Friday, July 24, 2009

Tangent: Playing Dragonborn in Pathfinder

Dragonborn have an interesting (and very recent) past, in terms of their attachment to the Dungeons & Dragons game. Their first appearance in 3.5 was as a transitive race made up of those who willingly underwent a process by which they were reborn into new, draconic bodies out of dedication to their god. It wasn't until 4th Edition that they saw an incarnation as a "true" race. They lack a clear place in Golarion. I will try to offer a few ways for you to establish dragonborn history within your Pathfinder campaign.

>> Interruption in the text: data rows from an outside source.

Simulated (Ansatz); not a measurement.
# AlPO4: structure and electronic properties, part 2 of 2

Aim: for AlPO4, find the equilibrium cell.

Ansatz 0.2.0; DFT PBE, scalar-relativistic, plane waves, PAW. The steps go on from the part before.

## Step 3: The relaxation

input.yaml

As draconic demihumans, it's clear that however they are incorporated they ought to have some connection to true dragons. It needn't be as direct as the result of a breeding process, but the clear influence of dragons in their physiology needs to be explained somehow. They also need a place of origin, and a place of refuge in the modern world. Here are a few suggestions on ways to insert dragonborn into Golarion:

  • The gold dragon Mengkare, ever in determined pursuit of societal perfection, experimented briefly with instructing a handful of his people to breed with him (or with other dragons he recruited for the purpose) in order to study the offsprings' worth. Though capable humanoids, he eventually determined that this new race would not move his society closer to perfection. Abandoning the project, he sent the dragonborn away from Hermea, scattering them to the nations of the inner sea. If you use this option, dragonborn have an extremely short history, and no personal culture save a shared bitterness at Mengkare's treatment of them (or their parents, if they are descended from those exiled by Mengkare).
  • During the height of Thassilon when the Runelords' magic might was at it's strongest, Karzoug the Claimer hatched a twisted plan. Though he numbered many dragons among his followers, their conniving minds prevented him from placing much trust in them. On the other hand, while he could easily cow and subjugate the human population, they lacked the might and ferocity of his dragon allies. In a moment of terrible insight, he realized that if he could combine the two he might create a race with the ferocity and cunning of a dragon, but without the force of will that made them impossible to utterly control. Using his powerful transmutation magic he was able to fuse dragon and humanoid together, creating a new race: the dragonborn. They served their master well, proving stronger than his human troops. But after the fall of Thassilon and the loss of their master, the dragonborn scattered. Some joined those humans who would eventually become the Shoanti tribes, others devoted themselves to the dragons, and more still traveled as far away from Thassilon as they could, making their way to other countries. (Credit to Eldim for this suggestion)
  • In the forming of the world, as Apsu and Tiamat created the gods themselves, they instilled a tiny portion of themselves in creation. During the Age of Darkness, hidden far away in the unexplored regions of the Mwangi Expanse, the dragonborn carved out a place for themselves in the endless jungle. Infused with the barest spark of divinity, dragonborn shaman foretold a rise to greatness in the Age of Glory to come. In preparation, a number of dragonborn were sent into the rest of the world to take stock of what they were certain would eventually become their domain. When word of the sundering of the magics of prophecy reached the ears of dragonborn civilization, however, scores of disillusioned tribesmen abandoned the Mwangi Expanse to try and bring about what they considered their destiny the old-fashioned way: by earning it.
Dragonborn in your Rise of the Runelords campaign might come from a rich tribal history, or enter play with a complete lack of personal heritage or identity. Here are some ways to give dragonborn a special relevance to the events of the adventure path:

  • As the progeny of a race that once belonged to the personal army of a Runelord, Thassilonian lore has seeped into dragonborn culture as legend and fable. Runes might have developed special significance for the dragonborn people, and the PC might find disturbing similarities between familiar dragonborn motifs and his increasing exposure to the ruins and remains of ancient Thassilon.
  • The PC took up a life of adventuring in order to embrace an imagined personal or shared racial destiny unmade at the advent of the Age of Lost Omens. As his adventures earn him more prestige and glory, he might become increasingly hopeful that the key to that destiny lies within reach. The prospect of uncovering the mysteries of ancient Thassilon only serve to fuel this drive.

1 comment:

Mysteria said...

I actually did something somewhat similar to your second idea, but simpler: I just renamed Dragonborn to Shoanti. So far, I haven't felt the need to explain how they came to exist - they simply do, just as humans or elves or dwarves exist.